On 11/22/2013, 8:04 PM, dxq wrote:
fixing SMS, do you mean that we only modify the SMS pass?
You don't need loop unrolling when you have a good software pipelining
and loop vectorization. A good software pipelining can see through any
number of iterations and has no problems with code cache locality in
comparison with unrolling. A good SFP is a perfect SFP (e.g. resource
constraints software piplening) which can deal with any loop bodies.
Unfortunately modulo scheduling deals with one BB loop body only (still
it covers most cases after if-conversion, it is easy and can be good for
supporting hardware with rotating regs file). Even if the current SMS
implementation pitfalls are fixed, there are still cases when unrolling
could be beneficial. So probably your approach is the best what can be
done for now. Also if you manage to implement the infrastructure with
copying/backup, it could be useful for a perfect SFP implementation.
Still I think we need long-term strategy for SFP in GCC.
if so, the problem we have to solve:
* how to make unroll and sms work together? calling unroll pass in sms,
but it would be needed more passes such as web, and it's perfect to rerun
all the passes between unroll and sms.
* unroll and web pass exsit in gcc, however gcc's passes only work for a
compilation unit, function, rather than a smaller unit we expect, loop.

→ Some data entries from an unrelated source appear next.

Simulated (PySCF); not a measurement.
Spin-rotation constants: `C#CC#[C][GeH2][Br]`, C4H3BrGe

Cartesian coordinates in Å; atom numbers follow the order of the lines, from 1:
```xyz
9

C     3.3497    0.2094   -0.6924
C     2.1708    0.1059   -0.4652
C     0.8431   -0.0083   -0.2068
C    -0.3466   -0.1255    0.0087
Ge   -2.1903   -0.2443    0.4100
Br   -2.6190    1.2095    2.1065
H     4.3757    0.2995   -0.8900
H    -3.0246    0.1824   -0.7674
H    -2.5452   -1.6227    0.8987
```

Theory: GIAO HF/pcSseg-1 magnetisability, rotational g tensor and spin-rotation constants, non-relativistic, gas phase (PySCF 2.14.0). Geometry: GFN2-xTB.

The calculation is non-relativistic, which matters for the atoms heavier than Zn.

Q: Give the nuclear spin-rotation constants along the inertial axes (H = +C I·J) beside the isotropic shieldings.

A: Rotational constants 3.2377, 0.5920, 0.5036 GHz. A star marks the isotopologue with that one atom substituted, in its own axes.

that's why we copy all global information, and rerun the passes between the
unroll and sms sevral times.
* if we need try more unroll factors, copying is also needed. the backup
exsits in single pass, so it would not be purged by GGC. but, if memory
consuming is huge, is there any risk for the other passes? from my
experience, when disable GGC between unroll and sms, with ggc_min_expand =
100 ggc_min_heap = 20480, and compile a big file, gcc crashes down.
That's what I can think of. you know, it's a very big and hard work. do
you have any suggestions about our current solution?